Data Pipeline Architecture Examples And Diagrams From Real Teams

Michael Segner
9 min readAug 17, 2023
Image courtesy of the author.

Data pipelines move data from a source to target system, often with some transformation along the way.

It’s important to understand this movement is rarely linear, and instead is a series of highly complex and interdependent processes.

For example, data may be extracted from multiple sources, reorganized, and joined at different times before ultimately being delivered to its final destination.

Good data pipeline architecture is critical to solving the 5 v’s posed by big data: volume, velocity, veracity, variety, and value. And a well designed pipeline will meet use case requirements while being efficient from a maintenance and cost perspective.

Now, let’s take a look at some common data pipelines before diving into some diagrams from real data teams.

In This Article:

-5 Data pipeline architecture designs and their evolution

-7 Best Practices

-6 Data Pipeline Architecture Diagrams From Real Data Teams

5 Data pipeline architecture designs and their evolution

Image courtesy of the author.

The Hadoop era, roughly 2011 to 2017, arguably ushered in big data processing capabilities to mainstream organizations.

Data then, and even today for some organizations, was primarily hosted in on-premises databases with non-scalable storage. Despite Hadoop’s parallel and distributed processing, compute was a limited resource as well.

As a result, data engineers spent considerable time modeling data and optimizing queries to fit within these constraints. Data pipeline architecture typically consisted of hardcoded pipelines that cleaned, normalized, and transformed the data prior to loading into a database using an ETL pattern.

Some organizations choose to still leverage an ETL pattern in the cloud, particularly for production pipelines where data contracts can help reduce data downtime.

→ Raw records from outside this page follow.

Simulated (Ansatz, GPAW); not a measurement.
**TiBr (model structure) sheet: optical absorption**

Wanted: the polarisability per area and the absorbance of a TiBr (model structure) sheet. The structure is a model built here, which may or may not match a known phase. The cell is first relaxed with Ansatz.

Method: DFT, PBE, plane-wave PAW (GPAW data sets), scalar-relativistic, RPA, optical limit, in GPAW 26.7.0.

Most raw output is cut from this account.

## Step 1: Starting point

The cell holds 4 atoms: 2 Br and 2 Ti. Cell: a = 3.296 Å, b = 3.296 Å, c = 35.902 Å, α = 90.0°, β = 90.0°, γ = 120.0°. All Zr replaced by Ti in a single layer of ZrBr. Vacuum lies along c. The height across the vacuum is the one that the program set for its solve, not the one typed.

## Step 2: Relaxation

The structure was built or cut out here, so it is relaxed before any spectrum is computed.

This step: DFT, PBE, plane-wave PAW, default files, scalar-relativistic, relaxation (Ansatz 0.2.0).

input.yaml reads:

Image courtesy of the author.

The modern data stack era, roughly 2017 to present data, saw the widespread adoption of cloud computing and modern data repositories that decoupled storage from compute such as data warehouses, data lakes, and data lakehouses. The term modern data stack refers to the multiple modular SaaS solutions that comprise the data platform and pipeline (more on those later).

With cost and physical compute/storage limitations largely lifted, data engineers started to optimize data pipeline architecture for speed and agility. Data could now be extracted and loaded prior to being transformed for its ultimate use. This scale and flexibility of the cloud and an ELT design pattern unlocked additional valuable use cases such as more widespread analytics, experimentation, and machine learning applications.

Image courtesy of the author.

While these batch data pipelines were ideal for analytical use cases, there has been an increased need for near-real time data. Streaming data pipeline architectures are typically run in parallel to modern data stack pipelines and used mainly for data science or machine learning use cases. The pattern can be described as stream, collect, process, store, and analyze.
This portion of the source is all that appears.